April 15, 2021
Neural network uses data on banking transactions for credit scoring
Researchers from Skoltech and a major European bank have developed a neural network that outperforms existing state-of-the art solutions in using transactional banking data for customer credit scoring. The research was published in the proceedings of the 2020 IEEE International Conference on Data Mining (ICDM).
Machine learning algorithms are already extensively used in risk management, helping banks assess clients and their finances. "A modern human, in particular a bank client, continually leaves traces in the digital world. For instance, the client may add information about transferring money to another person in a payment system. Therefore, every person obtains a large number of connections that can be represented as a directed graph. Such a graph gives an additional information for client's assessment. An efficient processing and usage of the rich heterogeneous information about the connections between clients is the main idea behind our study," the authors write.
Maxim Panov, who heads the Statistical Machine Learning group, and Kirill Fedyanin from Skoltech and their colleagues were able to show that using the data about money transfers between clients improves the quality of credit scoring quite significantly compared to algorithms that only use the target client's data. That would help to make better offers for trustworthy clients while lowering the negative effect of fraudulent activity.
"One of the defining properties of a particular bank client is his or her social and financial interactions with other people. It motivated us to look at bank clients as a network of interconnected agents. Thus, the goal of the study was to find out whether the famous proverb "Tell me who your friends are and I will tell you who you are" applies to financial agents," Panov says.
Their edge weight-shared graph convolutional network (EWS-GCN) uses graphs, where nodes correspond to anonymized identifiers of bank clients and edges are interactions between them, to aggregate information from them and predict the credit rating of a target client. The main feature of the new approach is the ability to process large-scale temporal graphs appearing in banking data as is, i.e. without any preprocessing which is usually complex and leads to partial loss of the information contained in the data.

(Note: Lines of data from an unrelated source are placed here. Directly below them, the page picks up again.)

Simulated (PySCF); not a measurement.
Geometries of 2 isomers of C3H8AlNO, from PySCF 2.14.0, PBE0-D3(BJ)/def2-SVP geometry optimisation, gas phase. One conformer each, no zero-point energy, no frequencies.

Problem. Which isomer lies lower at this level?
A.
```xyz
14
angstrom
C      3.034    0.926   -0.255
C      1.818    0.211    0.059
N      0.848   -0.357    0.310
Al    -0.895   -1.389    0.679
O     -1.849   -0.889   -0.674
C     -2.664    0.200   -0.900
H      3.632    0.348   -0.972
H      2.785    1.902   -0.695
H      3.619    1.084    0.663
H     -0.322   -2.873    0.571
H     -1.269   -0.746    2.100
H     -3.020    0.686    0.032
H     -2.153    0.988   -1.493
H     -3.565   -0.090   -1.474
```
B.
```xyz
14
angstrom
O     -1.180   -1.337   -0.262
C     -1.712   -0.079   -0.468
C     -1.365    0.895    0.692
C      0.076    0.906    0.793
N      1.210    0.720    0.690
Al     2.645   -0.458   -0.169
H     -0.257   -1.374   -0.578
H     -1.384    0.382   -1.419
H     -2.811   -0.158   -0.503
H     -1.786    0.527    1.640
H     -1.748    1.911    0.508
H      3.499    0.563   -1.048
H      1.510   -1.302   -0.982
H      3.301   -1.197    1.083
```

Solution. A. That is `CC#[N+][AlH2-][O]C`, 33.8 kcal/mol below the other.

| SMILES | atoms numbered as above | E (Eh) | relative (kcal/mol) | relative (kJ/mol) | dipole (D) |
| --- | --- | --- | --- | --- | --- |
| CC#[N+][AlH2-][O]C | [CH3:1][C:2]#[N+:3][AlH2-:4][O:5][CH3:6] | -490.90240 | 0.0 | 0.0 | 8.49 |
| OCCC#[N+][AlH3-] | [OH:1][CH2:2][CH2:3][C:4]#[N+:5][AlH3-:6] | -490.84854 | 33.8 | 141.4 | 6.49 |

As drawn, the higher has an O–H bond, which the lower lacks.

The researchers ran an extensive experimental comparison of six models and the EWS-GCN model outperformed all its competitors. "The success of the model can be explained by the combination of three factors. First, the model processes rich transactional data directly and thus minimizes the loss of information contained in it. Second, the structure of the model is carefully designed to make the model expressive and efficiently parametrized, and finally, we have proposed a special training procedure for the whole pipeline," Panov notes.
He also says that for the model to be used in banking practice, it has to be very reliable. "Complex neural network models are under the threat of adversarial attacks and due to the lack of knowledge of this phenomenon in relation to our model, we cannot use it in the production process at the moment, leaving it for further research," Panov concludes.